The trigger for belief is the precarious situation.1Note that “precarious”emerges from a sense of “given as a favour, depending on the favour of another, (of property) held by tenancy at will, uncertain, doubtful, suppliant” [“precarious, adj.”. OED Online. December 2020. Oxford University Press. (accessed February 15, 2021)]. L. prex is “prayer, supplication”. It pulls the agent into a ditch. It gives you a glimpse of the anti-naturalism. It works by a vigorous suspiciousness that throws externality into a wobbly chunk of singular dread. It organizes and synthesizes. And yet it foists up as its call-to-action a vector of meritocratic aggrandizement, of work and the labor of not-wanting-it-to-be-so-but-there-it-is-isn’t-it-horrible-and-shouldn’t-we-and-especially-you-be-ashamed. Into the futurity of its self-determined predestination, a furor. Something like “becoming”. Precarity is its pre-reflective abyss. The agent holds a mess for maximum reckoning against its enemies.

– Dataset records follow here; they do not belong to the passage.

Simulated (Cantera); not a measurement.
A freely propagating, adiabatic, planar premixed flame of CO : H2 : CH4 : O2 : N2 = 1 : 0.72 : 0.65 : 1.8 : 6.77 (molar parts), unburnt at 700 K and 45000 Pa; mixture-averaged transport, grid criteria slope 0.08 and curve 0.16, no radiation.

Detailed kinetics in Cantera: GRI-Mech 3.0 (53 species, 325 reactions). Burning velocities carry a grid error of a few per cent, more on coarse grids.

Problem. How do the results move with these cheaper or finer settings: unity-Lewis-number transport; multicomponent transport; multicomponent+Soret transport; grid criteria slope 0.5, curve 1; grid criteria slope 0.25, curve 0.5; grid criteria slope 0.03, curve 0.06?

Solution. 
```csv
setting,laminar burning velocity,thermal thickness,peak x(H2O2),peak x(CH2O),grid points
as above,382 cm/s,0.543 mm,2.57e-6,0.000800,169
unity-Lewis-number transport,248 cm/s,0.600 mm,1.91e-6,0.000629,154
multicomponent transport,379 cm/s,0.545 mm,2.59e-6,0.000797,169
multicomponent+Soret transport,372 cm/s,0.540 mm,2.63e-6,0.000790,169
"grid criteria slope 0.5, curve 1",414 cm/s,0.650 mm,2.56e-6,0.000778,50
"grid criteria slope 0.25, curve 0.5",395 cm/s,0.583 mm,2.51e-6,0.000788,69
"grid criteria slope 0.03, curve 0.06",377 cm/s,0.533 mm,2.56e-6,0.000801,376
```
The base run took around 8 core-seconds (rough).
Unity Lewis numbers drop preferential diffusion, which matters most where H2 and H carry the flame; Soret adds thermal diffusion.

This is the magic of the “before” as it squints in both directions:
1) the yet-to-occur with its oscillating glee or dread;
2) the antecedent location.
Both chime in to create an aesthetic assemblage only fictive because it hasn’t yet occurred, only factual as an instance of cultural belief.
Michael Barkun, in A Culture of Conspiracy, refers to the aesthetic assemblages and poetic productions of improvisational millenialism as “act[s] of bricolage, wherein disparate elements are drawn together in new combinations” (pp. 10-11). In its cacophonous roar of interlinking and unlimited semiosis, its scrappy proselytizing and memecry, improvisational millenialism signals a holistic picture of the world available for the seeker to transcend. It sets up the rules of engagement. In its ritual passagenwerk of stigmatized knowledge and rebuffs of the cultural center, the only way is a frenetic lunge at salvation via the touch of some hidden architecture, glimpsed only by hearsay.2Stigmatized knowledge: “claims to truth that the claimants regard as verified despite the marginalization of those claims by the institutions that conventionally distinguish between knowledge and error” (Barkun, p. 26)
Barkun writes of two “conditions” that must hold in order for improvisational millenialism to take root: 1) access to a bounty of “motifs”; and 2) existing “authority structures” have been sufficiently “weakened” in such a way as to allow for these combinations “to be taken seriously” (p. 19). But why stipulate a parliament of ideas? Why pretend that there is some consensus against which the fringe must be measured? It is only via the narrow lenses of historians that anyone could believe in a monocultural discourse. Though there is a sense in which fleeting and decentralized yet significant “social reinforcement” is just a click away.
There are three elements of improvisionational millenialism:
- Rejected knowledge, e.g. claims that revolt against something like Euro-Christian normative values
- Cultic milieu, e.g. anti-authoritarian and suspicious imaginary of beliefs and practices that fluidly interpellate its adherents
- Stigmatized knowledge claims, e.g. New Age crystal healing causation and the like, those that have been rejected by well-funded and major institutions of knowledge.
A conspiracy theory functions by generating stigmatized knowledge and auto-marking it as “stigmatized”. This is the ouroboros or cyclical nature of conspiracy theory–its claim of truthfulness depends upon it being truthful for only those claimants who have been sufficiently marginalized. And (perhaps) the reason for their marginalization is that they believe in such theories. Round and round and round we spin. The quality of “stigmatized” implies to the seeker that evil forces have already tried to hide the truth from view (Barkun, p. 28).
What physics of causal interconnectivity, what spiritual forces would be required by such a totality, such a geist-like complexity the human comprehension of which fails, of course, to effect an epistemic stability–so we must have belief through textual production of beliefs whose production makes them truthful of the reality they set out to explain.